George B. McClellan. Portrait by Mathew Brady, 1861
CMH Artifacts - Pieces of History
McClellan's Field Glasses
By Alan Bogan, Curator
The Civil War field glasses displayed below belonged to General George Brinton McClellan during his tenure as Commander of the Army of the Potomac. Most likely of French manufacture, these binocular are of japanned brass with pebbled leather on the tubes and sliding sun shades.
McClellan (1826–1885) graduated second in his class from the U.S. Military Academy in 1846. He participated in the Mexican War and was awarded brevets to first lieutenant and captain. In 1857, he resigned his commission.
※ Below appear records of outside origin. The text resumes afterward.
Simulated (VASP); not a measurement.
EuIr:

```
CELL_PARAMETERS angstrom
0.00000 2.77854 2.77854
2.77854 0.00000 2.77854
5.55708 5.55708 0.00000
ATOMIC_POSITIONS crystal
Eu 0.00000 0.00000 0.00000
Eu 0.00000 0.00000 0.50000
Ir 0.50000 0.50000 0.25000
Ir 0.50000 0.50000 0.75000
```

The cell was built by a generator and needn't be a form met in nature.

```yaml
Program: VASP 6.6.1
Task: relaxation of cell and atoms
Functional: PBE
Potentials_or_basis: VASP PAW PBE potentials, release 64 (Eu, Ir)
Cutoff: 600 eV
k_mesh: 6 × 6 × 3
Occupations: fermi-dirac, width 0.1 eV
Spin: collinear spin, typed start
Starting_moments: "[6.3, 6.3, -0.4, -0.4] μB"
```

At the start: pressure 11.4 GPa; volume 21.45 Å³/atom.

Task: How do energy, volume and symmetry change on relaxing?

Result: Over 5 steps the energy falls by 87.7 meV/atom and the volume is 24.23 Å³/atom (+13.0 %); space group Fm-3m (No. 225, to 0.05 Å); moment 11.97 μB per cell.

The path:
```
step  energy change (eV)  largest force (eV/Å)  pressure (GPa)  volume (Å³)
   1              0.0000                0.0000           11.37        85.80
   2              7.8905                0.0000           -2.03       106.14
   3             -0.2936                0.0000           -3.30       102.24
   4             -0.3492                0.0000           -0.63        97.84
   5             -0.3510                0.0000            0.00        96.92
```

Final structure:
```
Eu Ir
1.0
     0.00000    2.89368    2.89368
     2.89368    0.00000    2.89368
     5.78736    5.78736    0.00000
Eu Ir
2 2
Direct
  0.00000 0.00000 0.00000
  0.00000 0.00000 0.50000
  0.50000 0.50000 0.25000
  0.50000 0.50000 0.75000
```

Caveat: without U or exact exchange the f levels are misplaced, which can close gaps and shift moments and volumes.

In 1861, McClellan returned to service as a major general of the Ohio volunteers and soon attained the same rank in the Regular Army. His success at Rich Mountain in western Virginia brought him to the public eye at a critical time and he was assigned command of what would become the Army of the Potomac, which he organized into eleven 10,000-man divisions, each with three brigades of infantry, a cavalry regiment, and four six-gun batteries of field artillery. McClellan proved an adept trainer, forging a volunteer army into a disciplined military force. By November, he became General in Chief of the Army, replacing Major General Winfield Scott.
In the spring of 1862, McClellan landed his army at Fort Monroe, Virginia, as part of a bold plan to drive west along the Virginia Peninsula to capture Richmond. Immediately, McClellan showed himself wanting as a field commander, tending to be too cautious. Robert E. Lee who replaced Joseph Johnston as commander of the Army of Northern Virginia, fought McClellan to a series of tactical draws that led McClellan to withdraw his force to the James River and eventually back to Washington, D.C.
In September, General Lee crossed the Potomac River into Maryland and McClellan led the Army of the Potomac north. Meeting the Confederates along Antietam Creek near Sharpsburg on September 17, the armies fought to a draw in the Battle of Antietam. Two days later Lee withdrew to Virginia. McClellan failed to pursue the Confederates and remained in place until early November, reorganizing and requesting reinforcements. This delay prompted his dismissal as army commander. He retained his commission as major general, but held no further command during the war.